Skip to content

Masters Thesis Survey of Political Bots on Twitter during Summer of 2018

License

Notifications You must be signed in to change notification settings

dtroupe18/Thesis-Survey-Of-Political-Bots-On-Twitter

Repository files navigation

Survey of Political Bots on Twitter

This repo is a collection of the code and a limited amount of the data I collected for my Masters Thesis.

Overview

  1. I used Botcheck to find hashtags that were popular with political bots on Twitter.

Alt Text.

  1. I filtered the Twitter Stream on those popular hashtags using this script. This allowed me to collect hundreds of thousands of Twitter accounts that were tweeting on political hashtags in 2018. This data collection was sporadic during the summer of 2018 and ended with a focus on bots tweeting about the Brett Kavanaugh confirmation.

  2. After collecting political Accounts I obtained each account's CAP (complete automation probability) using Botometer via this script.

  3. I set a CAP score threshold for humans and bots based on previous research

Alt Text

  1. I trained an initial model to classify Twitter accounts using only their profile information.

  2. I order to assess Twitter's response to political bots I rechecked every account initially classified at a bot (21,418) using Botometer a again. This allowed me to obtain a second CAP score some accounts remained bots (7,496 or ~35%), other accounts were removed presumably due to bot behavior (9,126 or ~43%), and a surprising amount were no longer classified as bots (3,378 or ~16%) classified as human and (1,417 or ~6%) as unknown.

Alt Text

  1. I then trained new models using only the removed bots, and only twice classified bots.

Alt Text

  1. I analyzed bots observed tweeting during the controversial Brett Kavanaugh Supreme Court Nomination and compared them to the bots previously observed.

Alt Text

  1. Results

New political bot accounts are created in real-time to respond to political crises

Alt Text

Political bots are more active during these crises

Before Kavanaugh Nomination:

  • 408,220 total accounts
  • 9,991 bot accounts
  • 775,609 tweets sent
  • Bots sent 24,568 tweets or 3.17 % of tweets
  • Percentage of total accounts that are bots = 2.45%
  • Percentage of total accounts that are humans = 96.42%
  • Percentage of total accounts that are unknown = 1.13%
  • Overall average account age in days 1,686.679991181226
  • Average bot account age in days 698.6344710239215
  • Average human account age in days 1,719.1844113612112
  • Overall average CAP score 0.05379225294931851
  • Average human CAP score 0.03217073246946307
  • Average bot CAP score 0.7198592500519072

During Kavanaugh Nomination:

  • 287,307 total accounts
  • 11, 427 bot accounts
  • 412,814 tweets sent
  • 16,601 tweets or 4.02 % of tweets
  • Percentage of total accounts that are bots = 3.98%
  • Percentage of total accounts that are humans = 94.12%
  • Percentage of total accounts that are unknown = 1.9%
  • Overall average account age in days 1,599.7171736156795
  • Average bot account age in days 613.3258948105364
  • Average human account age in days 1,656.9227358455678
  • Overall average CAP score 0.07367285204538905
  • Average human CAP score 0.039484313069561155
  • Average bot CAP score 0.6990314467440416

The number of tweets an account has favorited is a strong indicator of bot status

Alt Text

TLDR

I used machine learning to classify political Twitter accounts as bot or human based on only their user profile.

Resources

Botometer - Provided classification for training data.

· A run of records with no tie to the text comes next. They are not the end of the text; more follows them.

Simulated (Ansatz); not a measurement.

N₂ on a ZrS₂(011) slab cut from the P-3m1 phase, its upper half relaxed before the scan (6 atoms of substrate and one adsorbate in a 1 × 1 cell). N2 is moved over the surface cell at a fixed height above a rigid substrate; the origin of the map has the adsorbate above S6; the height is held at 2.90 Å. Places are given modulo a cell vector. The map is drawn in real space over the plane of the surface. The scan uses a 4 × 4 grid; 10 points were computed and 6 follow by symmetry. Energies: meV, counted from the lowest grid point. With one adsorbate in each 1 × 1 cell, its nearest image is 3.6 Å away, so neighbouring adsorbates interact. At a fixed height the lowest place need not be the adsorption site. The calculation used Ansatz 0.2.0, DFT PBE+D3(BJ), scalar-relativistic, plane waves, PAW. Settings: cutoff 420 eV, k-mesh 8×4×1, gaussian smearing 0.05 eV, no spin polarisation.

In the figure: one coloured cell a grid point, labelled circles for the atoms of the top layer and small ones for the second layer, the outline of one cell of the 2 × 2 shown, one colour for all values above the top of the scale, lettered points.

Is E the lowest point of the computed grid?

Botometer API - Provided base Python code to make Botometer API requests.

Botcheck - Provided trending political bot hashtags to filter the Twitter Stream.

Twitter API - Provided tweet and user profile data collection.

Twitter Application - Provided the ability to create my own Twitter bot

Libraries Used

Tweepy - An easy-to-use Python library for accessing the Twitter API.

Scikit-learn - Machine Learning in Python.

Pandas - Python Data Analysis Library.

Matplotlib - Matplotlib is a Python 2D plotting library which produces publication quality figures in a variety of hardcopy formats and interactive environments across platforms.

Abstract

Bots are software applications that execute automated tasks called scripts over the Internet. Bots have become predominant on social media platforms like Twitter, and automate their interactions with other users. Political Twitter bots have emerged that focus their activity on elections, policy issues, and political crises. These political bots have faced increased scrutiny as a result of their association with online manipulation via the spread of misinformation. As bots have become more sophisticated, research has focused on advanced methods to detect their presence on social media platforms. However, little research has been performed on the overall presence of political bots and their dynamic response to political events. The research that has been performed on political bots focuses on these bots in the context of scheduled political events, such as elections. In this paper, we explore the bot response to an unexpected political event, describe the overall presence of political bots on Twitter, and design and employ a model to identify them based on their user profile alone. We collected data for more than 700,00 accounts tweeting with hashtags related to political events in the United States between May 2018 and October 2018. We designed a machine learning algorithm using user profile features alone that achieves approximately 97.4% accuracy in identifying political Twitter bots. In our analysis, we found (1) new bot accounts are created in response to political events, (2) bot accounts are more active during political controversies, (3) the number of tweets an account has favorited (liked) is a strong determinant of bot status. Full paper Slides

Link to Data Samples

Sample Data on Google Drive

  • Data Sample
    • AllUserProfilesWithCapScores.csv - Approximately 700,000 Twitter accounts with CAP scores from Botometer.
    • AllBots.csv - All Twitter accounts with a CAP score over 0.53 (bot threshold).
    • AllRemovedBots.csv - All Twitter bots that were removed from Twitter during data collection.
    • StillActiveBots.csv - All Twitter bots that were not removed from Twitter during data collection.
    • RemovedAndStillActiveBots.csv - Combined file with all removed and still active bots.
    • StillActiveNotBot.csv - Accounts that were initially classified as a bot but now have CAP < 0.53.
    • StillActiveUnknownStatus.csv - Accounts originally classified as a bot, but now have a CAP between 0.4 - 0.53.